VOD film review: The Levelling
Review Overview
Direction
8Cast
8Atmosphere
8David Farnor | On 13, May 2017
Director: Hope Dickson Leach
Cast: Ellie Kendrick, David Troughton
Certificate: 15
England has a strong tradition of folk horror. Disturbing, unsettling tales with their roots deep in the country’s pastoral history. The Levelling seems to be the latest in that line, opening with a fiery, drunken party on a Somerset farm, the kind of nocturnal gathering that could descend into witchcraft, ritual sacrifice or one of those other effigy-based hobbies. But that rural nightmare never appears. What emerges is a nightmare of a different kind.
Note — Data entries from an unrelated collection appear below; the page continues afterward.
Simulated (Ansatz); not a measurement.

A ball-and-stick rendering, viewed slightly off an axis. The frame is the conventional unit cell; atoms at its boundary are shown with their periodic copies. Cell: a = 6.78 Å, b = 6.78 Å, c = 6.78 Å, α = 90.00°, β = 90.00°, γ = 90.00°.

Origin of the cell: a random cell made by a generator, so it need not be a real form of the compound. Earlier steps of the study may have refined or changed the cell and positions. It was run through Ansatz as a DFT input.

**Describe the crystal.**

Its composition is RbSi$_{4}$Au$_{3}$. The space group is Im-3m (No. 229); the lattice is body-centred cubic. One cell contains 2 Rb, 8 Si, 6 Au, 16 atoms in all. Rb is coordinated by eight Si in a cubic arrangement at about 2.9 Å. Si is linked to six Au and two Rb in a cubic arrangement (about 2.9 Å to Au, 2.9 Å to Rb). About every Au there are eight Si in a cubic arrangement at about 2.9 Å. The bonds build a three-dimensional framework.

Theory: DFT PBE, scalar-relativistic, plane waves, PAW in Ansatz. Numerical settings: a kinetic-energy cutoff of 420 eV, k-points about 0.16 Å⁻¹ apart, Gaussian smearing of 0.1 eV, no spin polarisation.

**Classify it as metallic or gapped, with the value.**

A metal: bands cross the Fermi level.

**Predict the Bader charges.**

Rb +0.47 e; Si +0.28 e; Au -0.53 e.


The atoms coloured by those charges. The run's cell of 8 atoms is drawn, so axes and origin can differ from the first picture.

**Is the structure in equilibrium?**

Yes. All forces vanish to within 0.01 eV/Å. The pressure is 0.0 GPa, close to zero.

Director Hope Dickson Leach sinks into the squelching terror of that no man’s land between dread and reality with quiet confidence. It’s impressive to realise this is her feature debut – this is a drama with all the ominous, unsettling atmosphere of a seasoned filmmaker such as Ben Wheatley. We pick up events after that party, as Clover (Kendrick) returns home for the funeral of her brother. It’s an uneasy homecoming, one that reunites her with her father, Aubrey (Troughton), who is also struggling to comes to terms with their loss.
Leach’s script is stuffed with the pain of alienation, a feeling that she captures by never talking openly about it. This is a study of people failing to communicate, a melting pot of grief and lingering secrets that boils the complex relationship between Clover and Aubrey down to awkward silences. (It would make an effective low-key companion piece to Manchester by the Sea.)
Almost playing out like a two-hander, Leach places the burden of success on her cast, and the duo more than carry the weight. David Troughton is heartbreakingly good, as the dad facing the difficulties of running a farm on his own without financial support; he’s a man of anger and desperation, both buried beneath the day-to-day demands of manual chores. “You get up, get out of bed, and milk the bloody cows,” he tells Clover, with bleak resilience, during one heated exchange.
Ellie Kendrick is equally excellent. After impressing as Meera in Game of Thrones, she delivers a star-making central turn, communicating the wave of complicated feelings Clover is navigating with an unspoken intensity and a visible vulnerability, plus the occasional outburst. Dropped off in a car at the farm, she’s asked if there’s anything her driver can do. “Can you make it my dad instead of my brother?” comes the barbed reply. It’s one of the only times she uses the ‘d’ word: throughout the film, she calls him ‘Aubrey’, a little touch that speaks volumes.
Both father and daughter are unavoidably linked by this tragedy – and by the responsibility of the family estate. The Levelling of the title comes not just from death, that great proverbial leveller, but also from the Somerset Levels, the coastal plain that flooded severely in 2014. Aubrey is still drowning years after, with no claims giving him the compensation needed to pay the bills – and no son to perform the duties he was meant to, by inheriting the farm. Clover’s absence emerges as being just as brutal as her return. Even after leaving for university for five years, the family legacy has seeped out in unexpected ways: she’s training to be a vet and has also become a vegetarian, the latter leading to a prickly dinner scene involving a shepherd’s pie.
Such confrontations are rare, and Leach leans into them with a natural sincerity, before leaning out into the wide open spaces between to foster a deliberately unnatural sense of anticipation. Shots of the local wildlife (and the pervasive noise of the rain) are a beautiful but almost eerie backdrop to Clover’s gradual uncovering of what happened to her brother. Oil stains, badgers, candlelight, bullets. They all join together into a portrait of gathering portent, one that erupts but not in the way that you expect. There’s an ambiguity that counters the growing sense of sad clarity, as we circle around the horror of that fateful night with the bonfire. But this is not really the story of that incident: this is the tale of the cold morning after, of homesteads ruined and lives bound together in the most tragically ordinary of ways. There are deaths, rituals and supernatural terrors galore in Britain’s rich folk history. Sometimes, though, nightmares can be the most natural thing.